Decompress large bzip2 file with size = 1.9GB
parallelDecompressFromSplits cost 184.129 seconds (parallel settings: max_split_bytes = 10MB, max_working_readers = 4)
parallelDecompressFromSplits cost 85.2435 seconds (parallel settings: max_split_bytes = 10MB, max_working_readers = 16)
parallelDecompressFromSplits cost 63.2412 seconds (parallel settings: max_split_bytes = 10MB, max_working_readers = 32))
decompressFromFile cost 513.919 seconds
$ time bunzip2 -k 1.bz2
bunzip2 -k 1.bz2 527.65s user 11.66s system 99% cpu 8:59.65 total
parallelDecompressFromSplits speeds up bzip2 decompression performance by 8.1x at most in current case.
This is an automatic comment. The PR descriptions does not match the template.
Please, edit it accordingly.
The error is: Category 'Performance improvement' is not valid
- Errors in performance tests seem not related to this PR: https://s3.amazonaws.com/clickhouse-test-reports/58743/e23744108cf35c91103d7e7d1c8e852b2d19c150/performance_comparison_[1_4]/report.html
-
https://s3.amazonaws.com/clickhouse-test-reports/58743/e23744108cf35c91103d7e7d1c8e852b2d19c150/stateless_tests_flaky_check__asan_.html will be fixed.
-
I don't known how to avoid below errors, need your help.. https://s3.amazonaws.com/clickhouse-test-reports/58743/e23744108cf35c91103d7e7d1c8e852b2d19c150/upgrade_check__debug_.html
https://s3.amazonaws.com/clickhouse-test-reports/58743/f5caa6809030ce71d88c5da6a41e666c3aafcc5f/stateless_tests_flaky_check__asan_.html
I'm confused about this failed test, need your help, @Algunenano : which log should I look at to solve it?
Hope for your reviews, thanks very much!
@alexey-milovidov I'm trying to use another parallel gz/xz codec implementation based on https://github.com/mxmlnkn/rapidgzip, which is different from current implementation in https://github.com/ClickHouse/ClickHouse/pull/36933. It is not an easy work to plant rapidgzip to CH.
Could you please review and merge this PR firstly? Thanks!
@alexey-milovidov Hope for you reviews, thanks!
@alexey-milovidov any comments? Thanks !
Hi, @taiyang-li. I will be glad to review your PR. Could you, please, merge master and resolve conflicts to relaunch the CI system? Thanks in advance!

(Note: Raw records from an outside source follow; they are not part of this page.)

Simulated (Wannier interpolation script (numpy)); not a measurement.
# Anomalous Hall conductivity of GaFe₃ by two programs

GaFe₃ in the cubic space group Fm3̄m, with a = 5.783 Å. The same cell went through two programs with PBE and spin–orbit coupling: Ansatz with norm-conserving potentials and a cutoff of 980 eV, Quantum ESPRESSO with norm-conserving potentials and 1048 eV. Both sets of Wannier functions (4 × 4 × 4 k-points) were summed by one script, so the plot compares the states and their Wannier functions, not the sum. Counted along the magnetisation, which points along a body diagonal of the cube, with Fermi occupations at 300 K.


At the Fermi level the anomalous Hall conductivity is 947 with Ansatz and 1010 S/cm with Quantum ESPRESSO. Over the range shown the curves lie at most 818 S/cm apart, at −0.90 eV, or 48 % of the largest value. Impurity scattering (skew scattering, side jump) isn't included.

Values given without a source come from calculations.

@taiyang-li, could you explain, please, why we can't use bzip2 library and need our own implementation of bzip2 decompression in SplittableBzip2ReadBuffer.cpp?
@taiyang-li, could you explain, please, why we can't use bzip2 library and need our own implementation of bzip2 decompression in SplittableBzip2ReadBuffer.cpp?
In hadoop, single bzip2 compressed file is splitted into serveral splits, and each task processes one split, which means Hadoop MR could process single bzip2 file in parallel, especially when the file is large. I implemented it in CH, expecting that it brings performance benefits for bzip decompression.
In hadoop, single bzip2 compressed file is splitted into serveral splits, and each task processes one split, which means Hadoop MR could process single bzip2 file in parallel, especially when the file is large. I implemented it in CH, expecting that it brings performance benefits for bzip decompression.
Thank you for your response. I believe that this logic is too complex for our codebase. Could you please list all the reasons why we cannot use the code from bzip2 to solve this task? Perhaps we only need to add a small amount of code to the bzip2 library to resolve this issue?
In hadoop, single bzip2 compressed file is splitted into serveral splits, and each task processes one split, which means Hadoop MR could process single bzip2 file in parallel, especially when the file is large. I implemented it in CH, expecting that it brings performance benefits for bzip decompression.
Thank you for your response. I believe that this logic is too complex for our codebase. Could you please list all the reasons why we cannot use the code from bzip2 to solve this task? Perhaps we only need to add a small amount of code to the bzip2 library to resolve this issue?
I thought about it before, but I found reusing bzip2 lib to implement splittable bzip2 read buffer is probably impossible. bzip2 lib was designed to read the whole file instead of single file split. And it maybe the reason why hadoop implement splittable bzip2 read buffer without original bzip2 lib.
Dear @divanik, this PR hasn't been updated for a while. You will be unassigned. Will you continue working on it? If so, please feel free to reassign yourself.
@alexey-milovidov This PR has been blocked for a long time. Parallel bzip decompressor helps improve the performance when reading bzip2 files. Do you think it is possible to be merged into CH ? If not, I'll close it.